How much do you trust your financial adviser? Enough to listen to him or her when you don't agree? A new survey shows that most advisers and clients have different opinions on measuring a portfolio's performance.
How much do you trust your financial adviser? Enough to listen to him or her when you don’t agree? A new survey shows that most advisers and clients have different opinions on measuring a portfolio’s performance, according to Russell Investment.
Advisers (53%) measure a portfolio’s performance based on its progress toward meeting the clients investing goals, compared to only 29% of clients. Instead, clients like to see short-term factors. More than half (54%) look at one-year returns, 49% at the portfolio’s absolute return and 41% at the portfolio’s volatility.
"With the market volatility seen in 2011, it's not surprising that individual investors are fixated on one-year returns and portfolio volatility," said Frank Pape, director of consulting services for Russell. “But there is little actionable value in these short-term, backward-looking measures for the individual investor.”
In general clients are still pessimistic about the market whereas 78% of advisers were optimistic about the market over the next three years. Only 18% of clients seemed optimistic, but even this low number is higher than the 9% from December.
Despite this pessimism, clients still have higher expectations for portfolio returns than their advisers.
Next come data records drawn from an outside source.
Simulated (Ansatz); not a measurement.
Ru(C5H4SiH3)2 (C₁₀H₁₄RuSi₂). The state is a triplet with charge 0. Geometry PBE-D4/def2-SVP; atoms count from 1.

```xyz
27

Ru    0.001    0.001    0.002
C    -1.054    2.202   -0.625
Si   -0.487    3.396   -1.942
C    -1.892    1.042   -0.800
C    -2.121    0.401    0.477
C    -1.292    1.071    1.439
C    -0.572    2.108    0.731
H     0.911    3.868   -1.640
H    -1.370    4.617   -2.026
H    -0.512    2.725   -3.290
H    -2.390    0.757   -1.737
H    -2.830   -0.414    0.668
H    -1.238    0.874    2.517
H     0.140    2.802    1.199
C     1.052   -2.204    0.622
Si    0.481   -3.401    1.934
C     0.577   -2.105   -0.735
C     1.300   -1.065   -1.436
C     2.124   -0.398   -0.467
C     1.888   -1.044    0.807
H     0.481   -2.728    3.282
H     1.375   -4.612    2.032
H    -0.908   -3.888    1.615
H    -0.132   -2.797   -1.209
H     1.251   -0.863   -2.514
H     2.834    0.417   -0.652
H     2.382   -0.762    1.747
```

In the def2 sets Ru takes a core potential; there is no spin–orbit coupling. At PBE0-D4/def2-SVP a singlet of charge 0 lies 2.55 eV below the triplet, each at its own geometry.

"The broad equity markets have already met or surpassed the expectations of advisors and their clients…” Pape said. “But we are only three months into the year and anything could happen. We've also gotten here with very little volatility, so advisors must continually talk with their clients to set realistic expectations and refocus them on the most important success metrics for investing.”
The two groups also differ in which topics to discuss. Advisers like to talk about portfolio rebalancing/shifting asset allocation (41%), but only 11% of advisers say clients have raised these topics.
Other topics advisers are more likely to bring up are portfolio performance (34%) and running out of money in retirement (30%).
Clients are often interested in different topics because they are driven more by emotional needs than rational needs, Pape said.